Contribution short abstract:
The "Cultural Marxism" of Cultural Studies has only played a minor role within the discipline. I ask about the relationship between anthropology and cultural studies, how the two can learn from each other and help us envision a critical anthropology.
Contribution long abstract:
The "Cultural Marxism" of Cultural Studies has received some attention in anthropology, but has generally only played a minor role within the discipline, even within Marxist anthropology. While it seemed too Marxist for mainstream anthropology, it seemed as too culturalist (or post-Marxist) for economically oriented neo-Marxists, both within and outside anthropology.
This unfortunate constellation precluded both a critical dialogue or a friendly convergence of Cultural Studies and Anthropology. This is unfortunate because Cultural Studies offers an entry point into Marxism, that seems very promising for anthropologist. The focus on popular culture and “the people” seems to fit well with anthropology, without losing sight of political economy and crisis tendencies. Cultural Studies could also help to overcome the “economic bias” so often associated with Marxism, though not by abandoning issues such as class struggle, but by extending it to the cultural domain – which in turn makes it easier to grasp and explore ethnographically.
In my talk I ask about the relationship between anthropology and cultural studies, how the two can learn from each other and help us envision a critical anthropology. I address these questions in relation to my own work. In my older research on Hauptschüler I took inspiration from Paul Willis and Raymond Williams and combined this with an anthropological approach to Marxist notions of ideology and alienation. In my my current research on hooligans, I develop an ethnographic approach to conjunctural analysis, thus building on the writings of authors such as Stuart Hall and John Clarke.
Contribution short abstract:
Building on the decolonial dimensions of Marxist theory, the paper reconstructs the history of mainstream anthropology as a fervent supporter of capitalism's colonial, imperialist, and neoliberal historical fixes. Case studies consider the making of neoliberal anthropology in theory and practice.

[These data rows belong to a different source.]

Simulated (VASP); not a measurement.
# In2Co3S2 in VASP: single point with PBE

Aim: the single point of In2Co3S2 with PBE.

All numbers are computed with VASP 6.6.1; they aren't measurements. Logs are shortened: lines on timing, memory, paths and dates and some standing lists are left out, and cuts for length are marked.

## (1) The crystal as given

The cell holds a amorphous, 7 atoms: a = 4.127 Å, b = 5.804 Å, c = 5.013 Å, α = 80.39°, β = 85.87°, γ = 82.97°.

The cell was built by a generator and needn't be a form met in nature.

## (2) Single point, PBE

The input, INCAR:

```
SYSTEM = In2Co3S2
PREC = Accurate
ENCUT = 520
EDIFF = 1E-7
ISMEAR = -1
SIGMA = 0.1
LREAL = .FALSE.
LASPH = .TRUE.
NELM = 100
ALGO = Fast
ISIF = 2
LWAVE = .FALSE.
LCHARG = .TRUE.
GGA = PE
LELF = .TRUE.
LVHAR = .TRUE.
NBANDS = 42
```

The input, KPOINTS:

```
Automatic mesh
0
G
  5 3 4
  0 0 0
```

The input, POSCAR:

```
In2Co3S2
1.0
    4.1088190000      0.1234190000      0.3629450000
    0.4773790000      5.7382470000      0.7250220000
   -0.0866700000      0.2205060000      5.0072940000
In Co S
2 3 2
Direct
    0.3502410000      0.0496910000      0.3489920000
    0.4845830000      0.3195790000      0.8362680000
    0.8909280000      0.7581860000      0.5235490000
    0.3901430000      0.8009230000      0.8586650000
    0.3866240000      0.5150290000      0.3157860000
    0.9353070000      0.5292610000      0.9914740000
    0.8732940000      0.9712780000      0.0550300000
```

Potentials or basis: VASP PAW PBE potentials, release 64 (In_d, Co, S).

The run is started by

Contribution long abstract:
Building on the decolonial dimension of Marxist theories - as exemplified in the works of leading Marxist anthropologists like Eleanor Leacock, Sidney Mintz, and Peter Worsley as well as decolonial thinkers such as CLR James, Samir Amin, and more - this presentation reconstructs the history of mainstream anthropology as a fervent supporter of capitalism's colonial, imperialist, and neoliberal historical fixes. This move to establish a Marxist analysis of the historical complicity of mainstream anthropology with capitalism’s global regime of exploitation and super-exploitation and the mass murdering regimes that come with that is enriched with case studies on the making of neoliberal anthropology in a second step. Critical analysis of the work of Clifford Geertz and others on Indonesia allows for a sophisticated analysis of the deliberate silencing and invisibilising of mass movements calling for socialism in Indonesia, both before and after the 1965 mass killings. This is expanded with an analysis of mainstream anthropology’s deliberate silencing of Marxist movements in the small island state Mauritius in the works of Burton Benedict and Thomas Eriksen in a second case study.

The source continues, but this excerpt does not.